Taxing times for non-traditional student

Bridget Kleismit talks with Debra Wilburn, assistant director in Wright State University’s Career Services office during her exit interview for her internship with the Internal Revenue Service.

Bridget Kleismit talks with Debra Wilburn, assistant director in Wright State University’s Career Services office during her exit interview for her internship with the Internal Revenue Service.

French fries and rose petals.

Bridget Kleismit found them under the chair in her $30/night hotel room–her on-again, off-again home as an out-of-state intern.

The room was dirty.

Her neighbors fought, often yelling obscenities after midnight.

She later found out the hotel was used for welfare overflow.

Dirty room be damned, Kleismit was not going to be deterred from her dream: a full-time job as a revenue agent with the Internal Revenue Service.

“Bridget’s story demonstrates real success,” said Debra Wilburn, assistant director in Wright State University’s Career Services office. “It’s about building success. It’s not magic. It takes dedication.”

Dedication Kleismit has in spades.

Kleismit, the professional and middle-aged mom, toughed out less-than-desirable temporary living conditions two hours from home for 15 weeks.

In order to take advantage of a government internship with no job guaranteed, she worked four 10-hour days, commuted home to Clark County each weekend and carried eight credit hours at Wright State.

Kleismit found she could cook several dinners for her husband at a time, keeping him fed through the week while fending off the fleas on the road.

Kleismit’s road began in 2009 when she found herself in a tough spot.

She had been working for 12 years at Gordon Food Services as a buyer for the maintenance department. It paid the bills up until a fire happened at the plant. The aftermath for Kleismit was an allergic reaction to unknown chemicals.

It quickly became time for her to wrap up a bachelor’s she’d been pursuing for 26 years, much of that time spent at Wright State.

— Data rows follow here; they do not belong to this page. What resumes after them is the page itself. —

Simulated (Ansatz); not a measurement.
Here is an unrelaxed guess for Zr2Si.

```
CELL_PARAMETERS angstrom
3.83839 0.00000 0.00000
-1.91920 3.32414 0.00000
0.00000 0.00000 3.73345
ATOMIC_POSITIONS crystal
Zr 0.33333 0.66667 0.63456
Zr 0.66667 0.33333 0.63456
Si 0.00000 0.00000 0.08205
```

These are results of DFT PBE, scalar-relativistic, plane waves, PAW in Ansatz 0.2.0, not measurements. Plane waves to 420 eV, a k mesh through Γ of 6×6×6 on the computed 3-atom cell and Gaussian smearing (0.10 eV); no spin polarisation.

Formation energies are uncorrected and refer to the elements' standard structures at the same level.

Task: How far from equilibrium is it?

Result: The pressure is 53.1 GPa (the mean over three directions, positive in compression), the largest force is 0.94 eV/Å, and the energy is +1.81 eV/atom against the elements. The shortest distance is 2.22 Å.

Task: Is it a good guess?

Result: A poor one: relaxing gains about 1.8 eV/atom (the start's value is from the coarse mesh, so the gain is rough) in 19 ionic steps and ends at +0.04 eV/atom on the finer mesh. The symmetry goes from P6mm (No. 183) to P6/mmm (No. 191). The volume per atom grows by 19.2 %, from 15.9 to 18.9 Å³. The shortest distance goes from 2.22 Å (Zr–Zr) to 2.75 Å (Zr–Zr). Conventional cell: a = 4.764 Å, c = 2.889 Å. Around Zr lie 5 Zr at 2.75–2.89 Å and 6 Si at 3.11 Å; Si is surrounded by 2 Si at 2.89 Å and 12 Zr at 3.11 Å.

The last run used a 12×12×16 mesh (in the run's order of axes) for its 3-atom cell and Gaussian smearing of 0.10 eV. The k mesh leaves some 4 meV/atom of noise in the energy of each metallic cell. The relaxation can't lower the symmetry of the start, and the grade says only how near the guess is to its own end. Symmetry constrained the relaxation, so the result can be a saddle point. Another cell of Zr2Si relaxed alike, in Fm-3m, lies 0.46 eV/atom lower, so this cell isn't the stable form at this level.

Suddenly Kleismit’s part-time college endeavor spanning its third decade needed to come to a close. She needed to find a new career.

Kleismit’s college odyssey began in 1985 at Sinclair Community College, later taking her to Florida and back to the Miami Valley for work.

Back home, Kleismit decided she needed to go back to school and began working toward an associate in accounting from Edison State.

Her love for accounting grew with every class, and her dream of working for the IRS was born.

Kleismit got the job at GFS one class short of getting the degree.

For 12 years it didn’t matter, but she felt she’d lost an opportunity.

“My dream was to work for the IRS as an internal revenue agent, doing taxes,” said Kleismit. “I always wanted to do taxes for them. I didn’t even know there were other positions.(with the IRS)”

Little did she know her dreams might soon become a reality when she began searching for an internship last year.

Most internships these days pay nothing, and many internships in Washington require the intern to pay thousands out of pocket.

“I didn’t have that kind of money,” said Kleismit.

Faced with long odds, Kleismit took a chance and threw her name in the hopper for a fully funded internship with the IRS.

She submitted two essays, a resume and a GPA near 3.5 from Wright State and waited.

Months went by.

Finally she got word and got the internship.

She lucked out with the travel too. The middle-aged mom living outside Enon would report to an office in northern Kentucky and not one near northern Virginia.

The internship paid for room and board and a small stipend for food and necessities.

In a matter of weeks, Kleismit was working for the feds.

Brought in as a personnel security intern, she hit the ground running.

“My first month was hard,” said Kleismit.

“They talked in codes, CAG’s and CAH’s and I’d be taking notes, and by the time I caught up they’d already be on to something else. I learned by having to type up their notes.”

The internship began in September and ended last month. Determined to knock out her bachelor’s by March, Kleismit got credit for the internship and took two classes online.

The experience left a lasting impression on her, but the strongest impression may have been left with her superiors at the IRS.

“One thing that I did that really seemed to impress was when I showed how flexible I could be with running a corporate training session on conflict management,” said Kleismit.

She had to cut down a four-hour training session to just 35 minutes on short notice.

“When I was done, the managers wanted me to come back to teach other training courses,” said Kleismit

More often Kleismit was the student.

During her three-month stint, she was immersed in projects. “They gave me a lot of projects. I probably had 10 projects to work on in my first week.”

Each step of the way, Kleismit says she impressed with her professional polish. She says she owes it to her classroom training in organizational leadership. She’s on track to earn her bachelor’s degree this spring.

“With my presentation and speaking skills that I learned at Wright State, they thought I was executive level when I walked in the door at the IRS,” said Kleismit.

“The skills I used and learned at Wright State made it so I could get up in front of those meetings and talk.”

Kleismit may have just talked her way into a new career.

She says the IRS has made it clear it doesn’t want her to get away.

Kleismit says the agency is set to post a block of jobs this month that her superiors say she’s qualified for.

“All those night classes I took all those years finally added up to something.”